Up in Honey’s Room was published by William Morrow in 2007 as a sequel to The Hot Kid (2005). Carlos Webster, now an established U.S. Marshal, is assigned to track escaped German prisoners of war in wartime Detroit. His investigation leads him to Honey Deal, a young German-American woman recently divorced from a Nazi sympathizer, and into the city’s community of wartime German immigrants — some loyal, some not.
The novel extends Leonard’s Depression-era Oklahoma saga into World War II, using the home-front setting to explore themes of loyalty, identity, and the ambiguity of wartime allegiance. The Detroit setting connects the book to Leonard’s contemporary crime novels while the period detail — rationing, war bonds, Japanese internment — grounds it in specific historical reality.
Honey Deal
Honey Deal is one of Leonard’s most appealing female characters: smart, independent, and unintimidated by the men around her — whether they are federal marshals or Nazi sympathisers. Her evolving relationship with Carlos provides the novel’s emotional core, and Leonard handles the romance with the same unsentimental directness he brings to his crime plots.
Wartime Detroit
Detroit in the 1940s was the “Arsenal of Democracy” — the centre of American war production — and its German-American community was under intense suspicion. Leonard uses this setting to explore the tensions between patriotism and ethnic loyalty, between individual identity and collective suspicion. The escaped POWs are not cartoon Nazis but confused, frightened men caught in circumstances they cannot control.
Collecting Up in Honey’s Room
First edition (2007, William Morrow, New York): Boards with dust jacket.
Approximate market values:
- Fine/Fine in dust jacket: $20–$40
- Signed first edition: $50–$150
- Without jacket: $5–$10
Value trajectory (2016–2026): Minimal. A minor late-period Leonard.
Projected values (2026–2036): Modest. Signed copies should reach $100–$300.

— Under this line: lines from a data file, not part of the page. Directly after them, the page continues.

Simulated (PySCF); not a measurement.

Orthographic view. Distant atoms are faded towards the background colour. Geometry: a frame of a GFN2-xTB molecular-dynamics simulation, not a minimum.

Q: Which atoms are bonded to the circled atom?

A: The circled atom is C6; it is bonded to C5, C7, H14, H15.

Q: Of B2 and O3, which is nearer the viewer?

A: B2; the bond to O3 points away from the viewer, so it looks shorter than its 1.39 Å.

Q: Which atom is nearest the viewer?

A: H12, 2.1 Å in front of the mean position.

Frequently Asked Questions
Do I need to read The Hot Kid first? It helps — Carlos Webster’s character is established in The Hot Kid, and some plot threads carry over — but the novel works as a standalone.
How does this compare to Leonard’s contemporary crime novels? The period setting gives it a different texture — more leisurely, more atmospheric — but the method is identical: sharp dialogue, morally complex characters, and a plot that resolves through character rather than action.